Royal Caribbean Cruises Ltd., the world’s second-largest cruise operator, fell the most in more than three months as a stronger U.S. dollar and the need to discount tours in Europe prompted the company to cut its annual profit forecast.
Royal Caribbean tumbled 6 percent to $22.85 at 10:26 a.m. in New York, after earlier declining 7.6 percent for the biggest intraday drop since April 20. The Miami-based company had fallen 1.9 percent this year through yesterday.
“It is hard to distinguish how much of the pressure in Europe is connected to the Costa Concordia incident and how much is due to the economic roller coaster,” Brian Rice, chief financial officer, said in a statement, referring to an accident in January off the coast of Italy involving a ship owned by Carnival Corp. “The timing of the incident left a big gap during our peak booking period and filling that gap is disrupting our normal booking patterns,” he said.

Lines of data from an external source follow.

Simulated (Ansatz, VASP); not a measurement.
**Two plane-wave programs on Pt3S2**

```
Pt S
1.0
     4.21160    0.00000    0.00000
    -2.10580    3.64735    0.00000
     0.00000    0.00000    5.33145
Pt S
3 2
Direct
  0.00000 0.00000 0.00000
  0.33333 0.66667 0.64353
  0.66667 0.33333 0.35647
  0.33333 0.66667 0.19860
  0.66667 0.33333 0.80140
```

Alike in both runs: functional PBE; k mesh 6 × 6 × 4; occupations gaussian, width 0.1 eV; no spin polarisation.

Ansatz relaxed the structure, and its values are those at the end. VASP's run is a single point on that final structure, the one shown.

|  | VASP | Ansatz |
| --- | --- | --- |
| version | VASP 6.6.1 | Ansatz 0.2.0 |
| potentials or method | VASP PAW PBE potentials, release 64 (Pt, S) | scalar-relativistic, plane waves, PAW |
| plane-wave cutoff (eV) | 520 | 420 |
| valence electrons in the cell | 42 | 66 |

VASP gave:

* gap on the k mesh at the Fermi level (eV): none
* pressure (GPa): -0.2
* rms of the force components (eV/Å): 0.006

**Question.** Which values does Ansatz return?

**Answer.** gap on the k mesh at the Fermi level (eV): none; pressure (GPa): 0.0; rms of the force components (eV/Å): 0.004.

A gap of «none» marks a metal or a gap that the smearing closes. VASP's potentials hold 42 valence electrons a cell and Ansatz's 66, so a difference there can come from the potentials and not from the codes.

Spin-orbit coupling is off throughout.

Full-year profit will be $1.70 to $1.80 a share, the company said. That compares with a prior forecast of $1.80 to $2.10 a share. The average analyst estimate was $2.01, according to data compiled by Bloomberg.
The strengthening of the U.S. dollar and decreases in fuel pricing “have essentially offset one another,” the company said. A stronger dollar reduced the full year outlook by about 13 cents a share, according to the statement.